Egyptian officials on Tuesday brought to court the country’s Muslim Brotherhood-linked former president Mohammed Morsi to stand trial on charges relating to a 2011 jail break, as continuing violence targeting Egyptian political and security institutions continued to rock the country for the second week in a row. General Mohamed Saeed, head of the Interior Ministry’s technical office and a chief aide to Interior Minister Mohammad Ibrahim, was gunned down outside his house.

Islamist militant gunmen on a motorcycle killed a top Interior Ministry official in Cairo on Tuesday in the latest blow to a military-backed Egyptian government struggling to curb violence and suppress dissent. General Mohamed Saeed, head of the ministry’s technical office, was shot in his car outside his home in daytime. A Sinai-based militant group inspired by al Qaeda, Ansar Bayt al-Maqdis, said it carried out the attack against the “apostate, criminal” Saeed.
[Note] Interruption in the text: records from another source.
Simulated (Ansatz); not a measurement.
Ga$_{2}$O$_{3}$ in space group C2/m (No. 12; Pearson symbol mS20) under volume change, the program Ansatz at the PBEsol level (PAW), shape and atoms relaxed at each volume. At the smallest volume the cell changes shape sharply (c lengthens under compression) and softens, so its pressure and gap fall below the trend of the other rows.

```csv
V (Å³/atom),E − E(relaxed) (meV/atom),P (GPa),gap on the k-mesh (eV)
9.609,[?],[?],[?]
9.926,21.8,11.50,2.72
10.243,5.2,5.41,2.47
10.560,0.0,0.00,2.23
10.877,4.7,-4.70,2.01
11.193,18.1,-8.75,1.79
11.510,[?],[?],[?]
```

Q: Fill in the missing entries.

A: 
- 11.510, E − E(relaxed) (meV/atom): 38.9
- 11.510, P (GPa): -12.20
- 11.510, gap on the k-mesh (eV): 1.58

The attack comes in the aftermath of a series of bombings last week that targeted Cairo police stations, and a few months after senior police official Mohamed Mabrouk was assassinated. Ibrahim himself had been targeted last September by a suicide bomber. Cairo’s efforts to restore stability and security have diplomatic as well as geopolitical dimensions. Egyptian leaders, up to and prominently including the country’s presumptive next president Abdel-Fattah El-Sisi, have explicitly criticized the U.S. for insufficient support for the army-backed government against Islamist extremists. A diplomatic snub by Washington earlier this month, involving a bilateral trade summit, threatens to erode relations further.